Java CompletableFuture, Part 4: Production Patterns and Testing
How to handle fire-and-forget failures safely, keep systems stable under high event load, and write async tests that are fast and deterministic.
The Dark Side of Async
Parts 1, 2, and 3 of this series covered the async fundamentals, composition, and error handling. This part covers the patterns that separate production code from tutorial code.
Three areas to address:
- Fire-and-forget: when you do not wait for results, and why that is dangerous
- High pressure: what happens when tasks arrive faster than you can process them
- Testing: writing async tests that are fast and deterministic
Fire-and-Forget: Handle With Care
Fire-and-forget is when you start an async operation but do not wait for it to complete:
// Start the task and move on
CompletableFuture.runAsync(() -> sendAnalyticsEvent(event));
// Execution continues immediatelyWhen fire-and-forget is appropriate
- Non-critical operations (analytics, metrics)
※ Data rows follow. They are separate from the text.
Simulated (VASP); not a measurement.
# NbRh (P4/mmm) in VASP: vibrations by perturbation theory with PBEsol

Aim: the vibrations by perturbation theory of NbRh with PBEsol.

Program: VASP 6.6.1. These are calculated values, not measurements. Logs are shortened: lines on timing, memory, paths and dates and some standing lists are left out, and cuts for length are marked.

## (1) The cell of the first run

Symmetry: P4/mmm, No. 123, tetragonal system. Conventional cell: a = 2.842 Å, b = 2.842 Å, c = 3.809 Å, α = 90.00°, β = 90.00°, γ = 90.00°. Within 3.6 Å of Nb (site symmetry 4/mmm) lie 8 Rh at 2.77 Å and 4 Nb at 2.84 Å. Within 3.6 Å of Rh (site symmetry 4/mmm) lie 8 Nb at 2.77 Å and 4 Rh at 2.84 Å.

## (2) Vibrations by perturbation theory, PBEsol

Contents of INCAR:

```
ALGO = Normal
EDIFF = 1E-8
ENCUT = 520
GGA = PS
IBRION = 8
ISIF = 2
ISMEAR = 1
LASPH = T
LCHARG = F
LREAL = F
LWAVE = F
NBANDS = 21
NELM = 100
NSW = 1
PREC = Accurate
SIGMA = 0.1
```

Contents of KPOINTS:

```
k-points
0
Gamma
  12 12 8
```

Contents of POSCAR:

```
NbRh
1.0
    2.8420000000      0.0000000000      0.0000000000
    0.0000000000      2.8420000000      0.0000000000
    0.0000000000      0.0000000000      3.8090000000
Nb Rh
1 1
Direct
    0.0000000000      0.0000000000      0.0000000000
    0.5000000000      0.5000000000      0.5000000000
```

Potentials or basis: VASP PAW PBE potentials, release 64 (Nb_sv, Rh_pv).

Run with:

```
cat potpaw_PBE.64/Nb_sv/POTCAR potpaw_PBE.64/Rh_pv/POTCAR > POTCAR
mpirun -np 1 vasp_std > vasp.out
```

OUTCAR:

- Notifications where occasional failure is acceptable
- Cache warming and pre-loading
- Audit trails that should not block the main flow
When fire-and-forget is dangerous
- Critical business operations
- Operations where failure must be reported
- When you need to track completion
- When back-pressure is needed
Silent Failures
The most common fire-and-forget mistake:
// Bad: exceptions vanish silently
public void logAnalytics(String event) {
CompletableFuture.runAsync(() -> {
analyticsService.send(event); // If this throws, the exception is lost
});
}If analyticsService.send() throws:
- No stack trace is printed
- No error is logged
- No way to know it failed
- Analytics silently stops working
This looks like it handles errors, but it does not:
// Also bad: catches the error but discards it
CompletableFuture.runAsync(() -> analyticsService.send(event))
.exceptionally(ex -> {
return null; // Error caught and thrown away
});Safe Fire-and-Forget Patterns
Pattern 1: Always log errors
At minimum, always log errors in fire-and-forget operations:
public void safeFireAndForget(Runnable task, String taskName) {
CompletableFuture.runAsync(task, executor)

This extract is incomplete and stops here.